It seems that there is a bug in kqueue support code of netmap which can cause kernel panic. And I can reproduce the kernel panic with this simple program on -HEAD: #include <stdio.h> #include <assert.h> #include <sys/types.h> #include <sys/event.h> #include <sys/time.h> #ifndef NETMAP_WITH_LIBS #define NETMAP_WITH_LIBS #endif #include <net/netmap_user.h> static int kq_add(int kq, int fd) { struct kevent changes[1]; int ret; EV_SET(&changes[0], fd, EVFILT_READ, EV_ADD, 0, 0, NULL); ret = kevent(kq, changes, 1, NULL, 0, NULL); assert(ret != -1); printf("[%s] success\n", __func__); return (ret); } static void kq_wait(int kq) { struct kevent events[1]; int ret; ret = kevent(kq, NULL, 0, events, 1, NULL); assert(ret != -1); printf("[%s] success\n", __func__); } int main(void) { const char *ifname = "vale0:vm1"; struct nm_desc *d; int kq; d = nm_open(ifname, NULL, 0, 0); assert(d != NULL); kq = kqueue(); assert(kq != -1); kq_add(kq, d->fd); kq_wait(kq); return (0); } And below is part of the crash summary: freebsd dumped core - see /var/crash/vmcore.0 Fri Jan 8 22:19:39 CST 2016 FreeBSD freebsd 11.0-CURRENT FreeBSD 11.0-CURRENT #2 d1f6105(master)-dirty: Fri Jan 8 21:55:33 CST 2016 btw@freebsd:/usr/obj/root/freebsd/sys/GENERIC amd64 ...... panic: mutex nm_kn_lock not owned at /root/freebsd/sys/kern/kern_event.c:2073 cpuid = 1 KDB: stack backtrace: db_trace_self_wrapper() at db_trace_self_wrapper+0x2b/frame 0xfffffe011744c420 vpanic() at vpanic+0x182/frame 0xfffffe011744c4a0 panic() at panic+0x43/frame 0xfffffe011744c500 __mtx_assert() at __mtx_assert+0xbf/frame 0xfffffe011744c510 knlist_add() at knlist_add+0x20/frame 0xfffffe011744c540 netmap_kqfilter() at netmap_kqfilter+0x101/frame 0xfffffe011744c580 devfs_kqfilter_f() at devfs_kqfilter_f+0x81/frame 0xfffffe011744c5d0 kqueue_register() at kqueue_register+0x5bf/frame 0xfffffe011744c670 kqueue_kevent() at kqueue_kevent+0xc8/frame 0xfffffe011744c840 kern_kevent_fp() at kern_kevent_fp+0x99/frame 0xfffffe011744c890 kern_kevent() at kern_kevent+0x9f/frame 0xfffffe011744c8f0 sys_kevent() at sys_kevent+0x11c/frame 0xfffffe011744c9a0 amd64_syscall() at amd64_syscall+0x2db/frame 0xfffffe011744cab0 Xfast_syscall() at Xfast_syscall+0xfb/frame 0xfffffe011744cab0 --- syscall (363, FreeBSD ELF64, sys_kevent), rip = 0x80095bc7a, rsp = 0x7fffffffe988, rbp = 0x7fffffffe9e0 --- KDB: enter: panic ......

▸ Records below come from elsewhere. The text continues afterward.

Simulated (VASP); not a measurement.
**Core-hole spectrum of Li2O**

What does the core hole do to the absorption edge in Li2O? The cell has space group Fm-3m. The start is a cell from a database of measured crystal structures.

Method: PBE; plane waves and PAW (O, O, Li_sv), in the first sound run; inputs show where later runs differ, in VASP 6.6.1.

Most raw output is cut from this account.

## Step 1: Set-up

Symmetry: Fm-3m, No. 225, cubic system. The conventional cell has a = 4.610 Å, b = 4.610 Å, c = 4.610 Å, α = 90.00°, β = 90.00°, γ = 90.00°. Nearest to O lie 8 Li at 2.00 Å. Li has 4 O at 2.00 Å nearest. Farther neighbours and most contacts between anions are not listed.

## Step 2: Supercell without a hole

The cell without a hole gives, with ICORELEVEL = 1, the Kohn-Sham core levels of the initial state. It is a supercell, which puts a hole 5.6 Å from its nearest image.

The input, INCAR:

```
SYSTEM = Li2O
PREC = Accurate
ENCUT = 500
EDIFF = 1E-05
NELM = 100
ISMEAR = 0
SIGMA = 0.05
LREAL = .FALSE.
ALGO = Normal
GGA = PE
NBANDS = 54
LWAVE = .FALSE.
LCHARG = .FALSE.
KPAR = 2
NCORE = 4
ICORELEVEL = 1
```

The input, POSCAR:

I don't know enough to verify as a real bug, adding some folks who might have a grasp of what's going on here.
(In reply to Sean Bruno from comment #1) I think replacing 1 with 0 in the sys/dev/netmap/netmap_freebsd.c:netmap_kqfilter(), the call to knlist_add() would fix the issue at hand. But the panic probably means that netmap authors never ever run the code with INVARIANTS and WITNESS. Also, there are other comments in the netmap_freebsd.c, esp. about 'not even munmap() on close()' which are, together with conslusions made, at least strange.
Logged as netmap issue #521: https://github.com/luigirizzo/netmap/issues/521
(In reply to Konstantin Belousov from comment #2) I've verified that the change suggested by kib@ does, indeed, avoid the panic. I've submitted a pull request upstream to make that change. I don't know if we want a local fix in the meantime or not. Adding mmacy@ for an opinion as the commit log indicates he has been syncing with upstream recently.
This bug has been fixed in upstream (netmap PR #520).
(In reply to David Bright from comment #5) This fix was (accidentally) committed in base r337812 and incorporated into the upcoming 12.0-RELEASE; I just noticed that now when I went to MFC that commit to stable/11. Noting the commit now, considerably after the fact. Also, flagging this as MFC-ed to stable/12 as it actually was committed before 12.0-RELEASE.
A commit references this bug: Author: dab Date: Fri Nov 30 02:06:32 UTC 2018 New revision: 341275 URL: https://svnweb.freebsd.org/changeset/base/341275 Log: MFC r337812,r337814,r337820,r341068: Fix several memory leaks (r337812 & r337814). The libkqueue tests have several places that leak memory by using an idiom like: puts(kevent_to_str(kevp)); Rework to save the pointer returned from kevent_to_str() and then free() it after it has been used. r337812 also fixed a bug in the netmap kevent code. The inclusion of that fix was an oversight that I didn't notice until this MFC. Reference the code review and PR here in the MFC for completeness. r337820 & r341068 were white-space only changes as a follow-up to r337812 & r337814: After r337820, which "corrected" some spaces-instead-of-tab whitespace issues in the libkqueue tests, jmg@ pointed out that these files were originally space-based, not tab-spaced, and so the correction should have been to get rid of the tabs that had been introduced in previous changes, not the spaces. This change does that. This is a whitespace only change; no functional change is intended. PR: 206053 Differential Revision: https://reviews.freebsd.org/D16531 Sponsored by: Dell EMC Isilon Changes: _U stable/11/ stable/11/sys/dev/netmap/netmap_freebsd.c stable/11/tests/sys/kqueue/libkqueue/common.h stable/11/tests/sys/kqueue/libkqueue/main.c stable/11/tests/sys/kqueue/libkqueue/proc.c stable/11/tests/sys/kqueue/libkqueue/signal.c stable/11/tests/sys/kqueue/libkqueue/timer.c stable/11/tests/sys/kqueue/libkqueue/user.c stable/11/tests/sys/kqueue/libkqueue/vnode.c
I'm going to close this as fixed in 11 & 12. I don't intend to try to MFC to 10.